Dispose of items according to the label. Are you short on storage? Buy a small stand to store items.
If you do nothing else, fold or roll your towels up — nicely.
Home Office
If you need storage for your work area, make it separate from your daily life items.
Don’t operate on instinct. Before you tackle paperwork, check how long you actually have to keep it.
Throw away all broken items.
Kids’ art and memorabilia tends to congregate here. Fill up one box per child, close your eyes, and toss the rest.
Have one basket for unopened mail, one for bills to be paid, and one for filing.
Color-code your children’s items. Have one colored folder per child for useful info — everything from birth certificates to sports rosters.
Linen Cloest
Take everything out, and dust and wipe the shelves.
Keep sheet sets and pillowcases together. Either store sheets and duvet covers inside one pillowcase or tie the whole set up inside one sheet with a ribbon.
For piles, stack similar items — towels with towels, facecloths with facecloths — and use dividers.

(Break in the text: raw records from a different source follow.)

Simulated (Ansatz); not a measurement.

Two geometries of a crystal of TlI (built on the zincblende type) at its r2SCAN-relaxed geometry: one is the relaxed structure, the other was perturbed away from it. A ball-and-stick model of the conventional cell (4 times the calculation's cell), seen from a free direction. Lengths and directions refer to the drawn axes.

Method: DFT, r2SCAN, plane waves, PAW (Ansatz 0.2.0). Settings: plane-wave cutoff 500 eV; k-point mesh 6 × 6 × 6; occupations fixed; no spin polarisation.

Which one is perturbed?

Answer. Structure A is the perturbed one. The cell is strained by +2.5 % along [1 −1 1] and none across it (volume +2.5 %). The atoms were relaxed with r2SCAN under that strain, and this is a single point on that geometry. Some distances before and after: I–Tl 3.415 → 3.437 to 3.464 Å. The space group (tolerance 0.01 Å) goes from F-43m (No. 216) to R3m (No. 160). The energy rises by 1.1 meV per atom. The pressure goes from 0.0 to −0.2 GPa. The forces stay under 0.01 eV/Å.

For a neat finish, fold like you work in store, with folded edges facing out. Or roll them.
Don’t keep too many “extra” sets of sheets. Do you really need them?
Old sheets can become wash cloths.
Separate winter and summer linens, cotton, and wool blankets.
Use scented liners to make the cupboard fragrant.
Vacuum-bag spare duvet covers.
Use baskets for any random smaller items you keep in there.